8 Concepts of Art
Calvin Seerveld:
One misreads the knowledge won artistically if one thinks the painting or sculpture is simply a carbon copy of what is visible.
When the norm of allusively is transgressed the artwork becomes a tract.
Fundamentally art is…like a flower, like a jewel or an imaginative tear or a smile you giveaway to your neighbor, for Christ’s sake.
Walter Brueggemann
This is why poetry is so important; because the poetry just keeps opening and opening and opening whereas the doctrinal practice of the church is always to close and close and close until you’re left with nothing that has transformative power.
C.S. Lewis:
This is one of the functions of art: To present what the narrow and desperately practical perspectives of real life exclude.

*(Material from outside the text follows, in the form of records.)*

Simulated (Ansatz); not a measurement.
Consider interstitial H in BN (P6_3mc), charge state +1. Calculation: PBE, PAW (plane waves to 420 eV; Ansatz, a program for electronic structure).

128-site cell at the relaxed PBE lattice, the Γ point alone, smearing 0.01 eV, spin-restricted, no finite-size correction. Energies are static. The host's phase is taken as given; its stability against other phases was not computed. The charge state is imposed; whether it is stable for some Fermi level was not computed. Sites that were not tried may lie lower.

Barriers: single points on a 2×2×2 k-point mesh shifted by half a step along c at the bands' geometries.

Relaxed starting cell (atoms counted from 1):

The books or the music in which we thought the beauty was located will betray us if we trust to them; it was not in them, it only came through them, and what came through them was longing. These things—the beauty, the memory of our own past— are good images of what we really desire; but if they are mistaken for the thing itself they turn into dumb idols, breaking the hearts of their worshipers. For they are not the thing itself; they are only the scent of a flower we have not found, the echo of a tune we have not heard, news from a country we have never yet visited.
Jean-Jacques von Allmen:
Art is “basically the longing of things for liturgical self-expression, to find their justification in the praise for which they were created.”
Makoto Fujimara:
A grieving mother drove over 11 hrs to see my exhibit at Berry College Martha Berry Museum. She stood in front of my paintings and wept for a young son she lost only a week back. Art is a portal into the New, and I am grateful and humbled by these moments.